Much can depend on the culture of a particular company or industry, rather than the country it operates in. While service industries tend to be more female-friendly, industries such as oil and gas, IT, stockbroking and investment banking have traditionally been known for their ‘boys’ club’ culture, meaning women are excluded from male networks, and expected to work in the same way as men, with no allowances for women’s different needs or circumstances.
‘I wanted to be a stockbroker. I went to London and worked on the trading floor. I was working with all men and I liked the thrill of it, but it started to wear me down in the end,’ says Lucy Reed, a Melbourne-based, 34-year-old mother of two who left her career in finance after the birth of her children, and is now a yoga teacher. ‘You have to be a lot tougher to survive in there and you lose your femininity.’
Multinational corporations are often seen to offer more opportunities to women employees, both expats and locally hired. ‘There’s still a preference among Chinese organisations for male leadership,’ explains IDEO’s Michelle Cheng. ‘However, in international organisations there are more and more Chinese women and women leaders. I think that’s primarily due to influence from the West. The companies either transfer women over here, or they hire a good percentage of local females as well as males.’
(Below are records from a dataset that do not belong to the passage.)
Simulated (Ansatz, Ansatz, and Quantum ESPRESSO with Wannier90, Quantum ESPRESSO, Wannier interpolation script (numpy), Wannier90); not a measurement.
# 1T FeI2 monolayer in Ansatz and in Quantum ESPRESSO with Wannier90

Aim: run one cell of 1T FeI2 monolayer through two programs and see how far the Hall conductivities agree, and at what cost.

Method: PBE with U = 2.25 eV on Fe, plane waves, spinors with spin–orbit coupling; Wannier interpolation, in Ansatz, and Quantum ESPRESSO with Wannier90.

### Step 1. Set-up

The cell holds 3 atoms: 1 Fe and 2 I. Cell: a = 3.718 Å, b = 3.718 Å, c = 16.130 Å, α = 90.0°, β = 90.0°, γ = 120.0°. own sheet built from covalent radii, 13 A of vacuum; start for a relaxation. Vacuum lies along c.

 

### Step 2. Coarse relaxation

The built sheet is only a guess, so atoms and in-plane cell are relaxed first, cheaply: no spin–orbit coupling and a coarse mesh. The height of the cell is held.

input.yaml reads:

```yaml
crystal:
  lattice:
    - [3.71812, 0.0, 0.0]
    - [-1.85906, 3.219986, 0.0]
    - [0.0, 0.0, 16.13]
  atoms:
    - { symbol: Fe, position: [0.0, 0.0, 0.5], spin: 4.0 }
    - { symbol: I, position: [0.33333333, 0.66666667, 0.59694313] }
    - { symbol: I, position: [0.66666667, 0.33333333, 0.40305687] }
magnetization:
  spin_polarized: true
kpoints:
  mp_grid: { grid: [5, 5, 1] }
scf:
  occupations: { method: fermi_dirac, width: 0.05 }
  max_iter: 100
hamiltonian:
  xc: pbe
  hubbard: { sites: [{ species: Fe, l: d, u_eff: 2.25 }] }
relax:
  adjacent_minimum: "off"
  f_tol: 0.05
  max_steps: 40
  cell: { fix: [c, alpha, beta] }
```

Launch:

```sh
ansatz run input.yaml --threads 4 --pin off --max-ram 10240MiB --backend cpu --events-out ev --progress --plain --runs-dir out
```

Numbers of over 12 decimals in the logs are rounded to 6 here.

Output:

Many companies now see a business case for diversity and are making big efforts to incorporate more woman-friendly programs. Not only do companies loathe losing employees they’ve spent years and money in training, but mixed groups are also seen to make better business decisions. Research by American consultancy group Catalyst, which specialises in women’s business-development issues, has shown that companies with a higher representation of women in senior management positions financially outperform companies with proportionally fewer women at the top. Childcare, maternity and paternity leave, lactation rooms, flexible work hours, telecommuting and the introduction of women’s networks are some of the ways companies are trying to keep women in the workforce.
However, according to Gilmour, ‘the recession has put diversity on the backburner. Lehman Brothers had a very good program for getting women back to work. But they don’t exist anymore.’
Most analysts are uncertain how the global financial crisis will affect women’s progress in cracking the glass ceiling. ‘There’s going to be a shift to services as opposed to manufacturing, and women tend to dominate in the service industry,’ says Irene Natividad, a Washington-based Filipina-American who runs the Global Summit of Women, dubbed the ‘Davos for women.’ There’s a belief that women tend to be more conservative investors – hence beneficiaries of a backlash against the high stakes risk-taking that led to the global financial crisis, she says.
‘In terms of leadership, I think there’s been a greater demand for accountability, and women will go even further. I see this as an opportunity for women.’